The vice presidential debate was a painful exercise in the triumph of style over substance that should trouble every American voter.
Republican vice presidential nominee Mike Pence was declared the winner by numerous pundits and journalists, primarily on "style" points. It was enough for them, apparently, that Pence looked presidential — whatever that means — and was not rattled by a steady stream of attacks from Democratic rival Tim Kaine.
But that is precisely what was so unnerving about Pence's performance. When Kaine repeated well-known statements by Donald Trump about women as pigs, dogs and worse and about Mexicans and Muslims, Pence waved them off as "nonsense" or just plain wrong, shaking his head repeatedly for effect. This even though Kaine's assertions are easily proven, because Trump has said them in public settings. The fact-checking site PolitiFact looked at 32 statements by Kaine and Pence throughout the 90-minute debate. It determined that Kaine was truthful 79 percent of the time. Pence's rating was an abysmal 31 percent.
Kaine was without doubt clumsy and slow-footed in his initial debate outing. He came armed with facts, but appeared overrehearsed, sometimes overstated his claims and lacked the artful polish of Pence, who has years as a radio and TV talk show host under his belt. Trump, too, has benefited from a finely honed theatrical sense gained from more than a decade as a network television star.
But the content of one's words must matter at least as much as how they are said. No democracy can thrive where its citizens are so easily duped by theatrics, unwilling to probe beyond a facile surface.
Pence provided a measure of comfort for uneasy Trump supporters and perhaps for undecideds. He was calm and measured, and he is steeped in Republican ideology on fiscal and social issues. He comes across as what he is — a small-government conservative, through and through. But Pence clearly communicated something else — he was there less as Trump's defender than as someone who badly wants to be able to pick up the pieces once this is over and emerge as a contender in 2020.
In a deft skewering of his would-be boss, Pence responded to one attack on Trump by saying, with a completely straight face: "He's not a politician like you and Hillary Clinton and so things don't always come out the way he means." Thus does a skilled politician put the knife in his opponent and his running mate in one stroke.
Notably, at several points in the debate Pence didn't even attempt to defend Trump's often-offensive statements. That is understandable. He was in the unenviable position of having to stand up for a man who can barely draw a breath without insulting someone. It is easy to see why he often chose to remain silent rather than respond.

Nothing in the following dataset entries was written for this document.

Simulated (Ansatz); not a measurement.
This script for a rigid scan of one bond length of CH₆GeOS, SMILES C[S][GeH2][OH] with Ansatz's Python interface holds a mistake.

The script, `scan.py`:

The effects of Tuesday's debate won't linger. Well, except perhaps for Pence's deathless comment about "whipping out that Mexican thing" again, which social media has turned into a rallying cry for Hispanics.
What is important as the nation enters the homestretch of one of the most tumultuous elections in modern history is that voters pay close attention to what the candidates say, not just how they say it.